The Mudcat Café TM
Thread #159568   Message #3784934
Posted By: Jim Brown
12-Apr-16 - 02:12 PM
Thread Name: Origins: Gosport Tragedy/ Cruel Ship's Carpenter
Subject: RE: Origins: Gosport Tragedy/ Cruel Ship's Carpenter
Hello Gutcher,

It's good of you to post these and fill in a gap in the picture.

The two lines in the first one are from the old broadside text. The Roxburghe and other 18th century broadsides have: "At the fall of the damsel and her daughter dear, / In Gosport church they bury'd her there." The Scottish chapbooks and Peter Buchan have variations around "At the fall of a damsel and baby so fair, / And in Gosport church-yard they buried were." or "At the fate of the damsel and baby so fair, / And in Gosport Church-yard they buried her there." Since the Greig-Duncan lines mention the "baby so fair", I would reckon they come from a version of that sort. (They're certainly not from the American Deming version, which doesn't have those lines.)

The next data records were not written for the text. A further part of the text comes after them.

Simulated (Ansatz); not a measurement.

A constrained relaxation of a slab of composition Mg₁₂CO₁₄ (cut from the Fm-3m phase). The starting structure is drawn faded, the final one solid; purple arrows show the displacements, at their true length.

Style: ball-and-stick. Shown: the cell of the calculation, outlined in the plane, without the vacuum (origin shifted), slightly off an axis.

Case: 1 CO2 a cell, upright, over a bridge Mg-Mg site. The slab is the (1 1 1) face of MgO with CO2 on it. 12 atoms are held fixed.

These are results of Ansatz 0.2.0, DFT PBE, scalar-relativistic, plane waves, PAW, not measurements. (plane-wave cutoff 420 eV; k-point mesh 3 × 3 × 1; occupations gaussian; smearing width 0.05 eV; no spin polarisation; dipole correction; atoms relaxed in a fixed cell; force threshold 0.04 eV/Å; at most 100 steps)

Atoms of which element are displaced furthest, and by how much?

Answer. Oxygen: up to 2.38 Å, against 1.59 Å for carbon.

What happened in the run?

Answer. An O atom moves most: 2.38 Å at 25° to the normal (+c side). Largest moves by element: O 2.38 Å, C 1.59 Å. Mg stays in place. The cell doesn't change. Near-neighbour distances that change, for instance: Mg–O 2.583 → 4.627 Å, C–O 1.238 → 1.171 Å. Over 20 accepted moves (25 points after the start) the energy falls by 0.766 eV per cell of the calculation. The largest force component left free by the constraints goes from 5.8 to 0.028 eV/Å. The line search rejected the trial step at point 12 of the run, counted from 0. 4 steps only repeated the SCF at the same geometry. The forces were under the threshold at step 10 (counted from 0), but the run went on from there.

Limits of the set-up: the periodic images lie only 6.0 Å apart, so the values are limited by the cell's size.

The second one is from the burlesque version, "Molly the Betrayed or The Fog-Bound Vessel". Maybe the tune makes it funnier, but as far as I can see, apart maybe from the second line, more usually "For grammar or graces none could her excel", pretty much all the humour seems to come from making fun of people who pronounce "w" as "v" (Cockneys?) - though fit for the Aiberdeenshire fowk wad hae lauchit at that is mair nor A can faddom.